Games where every player knows the complete history (like chess). The game is a tree with decision nodes, actions, and payoffs. Any extensive-form game can be converted to normal-form, but this can introduce problematic Nash equilibria involving non-credible threats. Subgame-perfect equilibrium is a refinement that requires Nash equilibrium in every subgame. Backward induction computes subgame-perfect equilibria efficiently by working backwards from the leaves:

Backward induction

Backward induction solving a game tree (green annotations show calculated values).


B - Imperfect-Information Extensive-Form Games

In many games, players don't observe all previous moves (like poker). Information sets group nodes a player can't distinguish (shown as dashed blue lines):

Information set example

Game with information sets representing imperfect information.

A key concept is behavioral strategies: instead of mixing over complete strategies (as in normal-form), players randomize independently at each information set. For games with perfect recall (where players remember their own past actions), behavioral strategies are equivalent in expressive power to mixed strategies. Without perfect recall, some mixed strategies cannot be represented as behavioral strategies and vice versa.

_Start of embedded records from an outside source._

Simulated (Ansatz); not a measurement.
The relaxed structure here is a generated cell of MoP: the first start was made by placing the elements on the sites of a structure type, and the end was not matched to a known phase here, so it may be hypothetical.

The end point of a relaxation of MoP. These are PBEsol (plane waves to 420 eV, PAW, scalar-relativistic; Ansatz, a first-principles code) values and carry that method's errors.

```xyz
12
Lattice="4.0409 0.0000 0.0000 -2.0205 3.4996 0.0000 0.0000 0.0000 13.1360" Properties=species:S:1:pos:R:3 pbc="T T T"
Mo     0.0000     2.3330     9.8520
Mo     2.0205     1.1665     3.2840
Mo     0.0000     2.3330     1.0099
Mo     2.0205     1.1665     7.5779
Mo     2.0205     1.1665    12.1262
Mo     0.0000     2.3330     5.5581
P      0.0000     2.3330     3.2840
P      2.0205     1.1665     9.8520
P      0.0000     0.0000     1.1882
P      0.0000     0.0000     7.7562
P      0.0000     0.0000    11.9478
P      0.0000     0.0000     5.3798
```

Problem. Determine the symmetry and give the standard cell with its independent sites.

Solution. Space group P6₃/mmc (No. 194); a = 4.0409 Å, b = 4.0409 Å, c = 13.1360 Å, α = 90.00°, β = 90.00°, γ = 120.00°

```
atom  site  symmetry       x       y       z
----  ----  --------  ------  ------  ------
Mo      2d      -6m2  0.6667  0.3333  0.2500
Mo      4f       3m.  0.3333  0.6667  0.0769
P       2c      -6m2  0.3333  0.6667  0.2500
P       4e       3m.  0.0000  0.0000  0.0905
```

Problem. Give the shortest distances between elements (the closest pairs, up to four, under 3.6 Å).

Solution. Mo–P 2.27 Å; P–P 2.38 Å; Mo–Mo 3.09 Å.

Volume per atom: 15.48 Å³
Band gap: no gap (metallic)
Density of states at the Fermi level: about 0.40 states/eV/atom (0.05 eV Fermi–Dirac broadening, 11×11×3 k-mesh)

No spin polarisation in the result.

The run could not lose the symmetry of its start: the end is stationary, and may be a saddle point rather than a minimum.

C - Computing Equilibria with the Sequence Form

The sequence form provides efficient computation for imperfect-information games with perfect recall. A sequence is the set of actions a player takes to reach a node. A realization plan assigns probabilities to sequences such that probabilities sum correctly up the tree. Computing best responses becomes a linear program (or its dual), dramatically more efficient than enumerating all behavioral strategies.

This notebook also covers sequential equilibria, which extend subgame-perfect equilibrium to imperfect-information games. The key challenge: when information sets group nodes together, players must form beliefs about which node they're at. Sequential equilibrium requires strategies to be optimal given these beliefs:

Sequential equilibrium example

There are two Nash equilibria: LU and RD. But it's a bit odd! In truth player 1 would realise if they do R then player 2 will go D, which is better for player 1 than LU. The only true equilibria is then RD. We can see this if we compute the subgames. In this case the subgames are trivial as each player just makes the best decision they can:

Subgame values

When it comes to imperfect-information games this concept is extended into "sequential equilibria" and gets a bit more complicated. Let's assume that the second player doesn't know what the first did. Then we get something more like this:

Imperfect information variant

We can no longer just push back the values, because what player 2 will do is dependent on what player 1 does. We have to deal with a forest of subgames. Notice that the subgame from C and from R have different optimal solutions! So we can't use the subgame-perfect equilibrium logic.

06 Richer Representations - Beyond the Normal and Extensive Forms

Many real-world interactions don't fit one-shot normal-form games or finite extensive-form games. This section explores richer representations: repeated games, stochastic games, Bayesian games with incomplete information, and compact representations.


A - Repeated Games

When agents interact repeatedly, cooperation can be sustained through future punishment threats. The folk theorem says any outcome better than minimax can be sustained as equilibrium. The notebook explores bounded rationality using finite automata to represent strategies, constraining computational complexity:

Tit-for-Tat automaton

Classic Tit-for-Tat strategy as a finite automaton.

The notebook demonstrates computing Nash equilibria for automata-restricted strategies in repeated games, showing that not all equilibria involve always defecting.


B - Stochastic Games

A stochastic game combines game theory with MDPs - multiple states with transitions after actions. This generalizes both normal-form games (one state) and MDPs (one player). Strategies can be behavioral, Markov, or stationary. The notebook uses value iteration adapted for two players, computing Q-functions and finding Nash equilibria at each state. However, this optimizes per-state rather than globally, potentially missing some equilibria. Computing equilibria is generally much harder than single-player MDPs.


C - Bayesian Games

Players have private information ("types"). For example, in auctions each bidder knows their own valuation but not others'. Three equivalent representations: information sets, extensive form with Nature making initial random choices, and epistemic types with a common prior. Expected utility can be computed ex post (knowing all types), ex interim (knowing your own type), or ex ante (knowing nothing). Mechanism design uses Bayesian games extensively.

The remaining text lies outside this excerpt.